But the talks on Wednesday are actually to take place one day after a date that had widely been reported as the framework deadline. Indeed, on Tuesday, the Washington Examiner described that day’s date, March 24, as the “original deadline” for such an agreement, suggesting that the negotiators had effectively extended the deadline by a week without acknowledging that they were doing so.

Of course, the original deadline not only for a framework agreement but for a final one was actually last summer. Following a lack of progress, this was extended to November 24 and then was extended again to the end of June with the understanding that a framework would be established in March. Now the Examiner points out that the supposed deadline for that preliminary accord has passed without any such agreement and without further progress by the US Congress toward legislation related to the issue.

Two bills are pending in Congress but have been delayed by Democrats who support the measures but have agreed to wait at least until the president completes negotiations over the framework deal. One bill would grant congressional oversight on any such deal and would require periodic demonstration of Iran’s compliance. Another would outline more punishing economic sanctions to be imposed on the country if a deal is not finalized or if Iran is found to cheat on it.

The lack of any further action on these bills on Tuesday suggests that Congress has embraced the later deadline, despite congressional statements on the talks specifically citing March 24. The Obama administration has been able to accomplish this silent extension and to get Congress to accept it by exploiting initial vagueness about the details of the November extension.

At that time, negotiators said that the final deadline was to be the last day of June and that a framework agreement would be due after four months. The March 24 deadline was determined by projecting forward exactly four months from the previous lapsed deadline, but March 31 can be justified by looking back three months from the final deadline. Negotiators on both sides have insisted that that is indeed the final deadline.

But in the meantime, vagueness regarding the framework may still be further exploited to evade public expectations after the now-definite March 31 deadline. At the same time that the exact deadline was not declared, neither was the exact content of any such preliminary agreement. Many have assumed that this would take the form of a written accord, but last week the US State Department explicitly denied rumors that a draft agreement was making the rounds at Lausanne.
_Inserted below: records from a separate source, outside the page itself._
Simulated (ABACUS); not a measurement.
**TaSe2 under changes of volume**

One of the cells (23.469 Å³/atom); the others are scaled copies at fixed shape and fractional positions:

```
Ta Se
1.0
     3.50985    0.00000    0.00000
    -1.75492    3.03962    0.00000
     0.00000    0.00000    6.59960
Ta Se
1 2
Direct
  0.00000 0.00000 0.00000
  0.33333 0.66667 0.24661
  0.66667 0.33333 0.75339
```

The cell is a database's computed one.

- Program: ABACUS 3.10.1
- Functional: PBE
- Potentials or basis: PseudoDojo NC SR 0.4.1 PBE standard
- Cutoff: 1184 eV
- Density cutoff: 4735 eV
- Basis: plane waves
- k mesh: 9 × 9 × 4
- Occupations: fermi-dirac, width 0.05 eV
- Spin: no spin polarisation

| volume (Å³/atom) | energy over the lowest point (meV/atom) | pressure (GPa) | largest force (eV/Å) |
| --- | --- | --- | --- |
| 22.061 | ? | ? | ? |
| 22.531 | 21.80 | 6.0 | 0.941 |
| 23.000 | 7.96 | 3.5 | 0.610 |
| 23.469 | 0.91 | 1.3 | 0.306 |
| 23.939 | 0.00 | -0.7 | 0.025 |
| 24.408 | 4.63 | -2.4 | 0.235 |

On Tuesday, NPR’s Morning Edition discussed what might be presented to the public if progress is made in the talks this week. The program described the end of March as simply being a deadline to “get something done,” and clarified that while some are looking forward to a “framework agreement,” others have described the negotiators as merely working toward a “political understanding.”

The latter terminology has especially been championed by Tehran, in keeping with Supreme Leader Ayatollah Ali Khamenei’s public rejection of the very idea of splitting negotiations into two parts. The non-specific language may leave open the possibility for Iran to continue rejecting a formal framework at the same time that the US claims that a “political understanding” has been reached regarding what the two sides will be working toward in the next three months.